Good quality Japanese food usually comes at a price in Singapore - and it can be a very high price. So it is a very pleasant surprise to look at the menu at Sakurazaka and see how affordable this new shabu shabu (Japanese hotpot) restaurant is.
Opened barely two weeks ago in Greenwood Avenue, the place serves premium meats such as Joshu wagyu and shirobuta (white pig). There is an a la carte menu, but for the best value, the sets are what you want to look at.
There are four to choose from - three for shabu shabu and one for sukiyaki.
Prices range from $95 for two persons for a pork set to $128 for two for the beef set.
Each set comes with a starter, assorted vegetables, rice or noodles, dessert and a choice of two broths.
24 Greenwood Avenue, tel: 6463-0333 (no reservations), open: 6 to 10.30pm daily
Food: 4 stars
Service: 3.5 stars
Ambience: 3.5 stars
Price: Budget from about $56 a person, without drinks
The last shabu shabu is the bouillabaisse set ($108 for two), which comes with seafood such as tiger prawns, scallops, red snapper and squid, and a choice of bouillabaisse stock, which is not available for the other sets.

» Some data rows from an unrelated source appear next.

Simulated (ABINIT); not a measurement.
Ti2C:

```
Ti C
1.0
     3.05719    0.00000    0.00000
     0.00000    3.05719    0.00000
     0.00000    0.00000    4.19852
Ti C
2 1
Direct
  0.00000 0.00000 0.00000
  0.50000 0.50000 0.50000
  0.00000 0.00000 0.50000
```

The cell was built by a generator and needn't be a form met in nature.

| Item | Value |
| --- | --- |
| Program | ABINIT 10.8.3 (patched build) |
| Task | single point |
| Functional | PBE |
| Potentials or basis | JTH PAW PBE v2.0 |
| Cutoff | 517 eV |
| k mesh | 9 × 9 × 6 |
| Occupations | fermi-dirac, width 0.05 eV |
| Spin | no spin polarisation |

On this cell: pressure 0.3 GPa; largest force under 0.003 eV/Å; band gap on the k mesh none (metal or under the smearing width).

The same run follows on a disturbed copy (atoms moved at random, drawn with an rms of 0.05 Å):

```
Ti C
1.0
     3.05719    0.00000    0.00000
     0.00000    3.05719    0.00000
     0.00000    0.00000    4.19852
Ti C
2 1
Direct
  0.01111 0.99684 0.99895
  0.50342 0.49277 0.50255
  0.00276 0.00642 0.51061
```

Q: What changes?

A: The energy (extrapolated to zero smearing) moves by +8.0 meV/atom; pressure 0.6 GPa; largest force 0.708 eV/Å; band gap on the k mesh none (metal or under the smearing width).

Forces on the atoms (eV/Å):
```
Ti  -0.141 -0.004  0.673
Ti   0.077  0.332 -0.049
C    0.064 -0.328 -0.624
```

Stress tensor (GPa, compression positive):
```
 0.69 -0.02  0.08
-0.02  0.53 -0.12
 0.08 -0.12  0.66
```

The sukiyaki set ($150 for two) comes with different types of beef.
So you can have a full meal from $56 to $88 a person even after adding the service charge and tax.
The pork set is what I go for.
To kick off the meal, you are served two slices of Iberico pork to be cooked at the table on a hot stone, which you then dunk into sukiyaki sauce mixed with a barely cooked egg.
Called ishiyaki sukiyaki, this is to give shabu shabu diners a taste of what the restaurant's sukiyaki tastes like.
Unlike other restaurants, which cook sukiyaki in a hotpot with a sweet broth, the version here is cooked with just a little sweet sauce in a shallow pot. But I don't have a sweet tooth and prefer the shabu shabu.
The pork in the ishiyaki sukiyaki tastes lovely, but a problem I have both times I dine at Sakurazaka - first invited and then unannounced - is that the first slice gets stuck on the stone and has to be scraped off bit by bit. So you really get to enjoy one slice whole, which is the way to savour the flavour fully.
What comes next is the hotpot, for which you can pick two broths. There are four to choose from: chicken, pork, ago dashi and soya milk. I pick the ago dashi and soya milk and the dashi turns out better.
Ago dashi is made with dried flying fish and has a mild sweetness that is very pleasant. That is what you want in a hotpot because it flavours the ingredients without masking their original taste.
The soya milk broth has a distinct taste of soya beans when I taste it before cooking the ingredients. But that characteristic is not imparted to the cooked food. Still, it is a subtle broth that does not obscure the ingredients even if it is not as sweet as the ago dashi.
Two types of Kyushu pork are served: 200g of belly and 200g of loin. The almost all-lean loin is healthier, but it is the belly that tastes better. Its aromatic fat also smoothens the texture of the meat.
Dunk the thin slices of meat into simmering, not boiling, broth for just a few seconds if you do not want them overcooked.
Three dips are provided: goma (sesame sauce), shiyo ponzu (a clear citrusy sauce) and ponzu that is made with miso essence instead of the usual soya sauce.
The ponzu, which has a strong umami flavour and is not overly tart, is my favourite and works with everything from vegetables to meat.
I add an extra order of Joshu wagyu ribeye ($45 for 100g) for variety and the buttery flavour of well-marbled beef does not disappoint.
You can also order a beef set and add the shirobuta belly ($12 for 100g) if you prefer to have more beef.
The rest of the shabu shabu comprises the usual assortment of vegetables and mushrooms that provide a break from the meat.
To wrap up the shabu shabu, you have a choice of rice or noodles to add to the broth. Sakurazaka also does a Japanese rice risotto, with cheese to thicken it.
They are all good. The noodles are smooth and springy, while the rice absorbs the tasty soup and turns it into a comforting porridge. Even the odd risotto works, especially with the bouillabaisse broth, which has a more Western flavour.
Dessert is kakigori (Japanese shaved ice), with a choice of six flavours such as matcha, strawberry and mango.
The one I like is port wine, which has small cubes of port wine jelly buried in the syrup-drenched ice along with mandarin orange wedges.
A small container of condensed milk is served on the side if you like it sweeter, but it's good as it is.
If you like milk, go for the Hokkaido milk kakigori. The first scoop tastes of too much dairy, but the rich milk flavours soon grow on me and I find myself enjoying the dessert more and more.
To enjoy both, share the port wine and Hokkaido milk with your dining companion. With one tart and refreshing, and the other rich and sweet, they are a perfect match.
- The Sunday Times paid for its meals at the eateries reviewed here.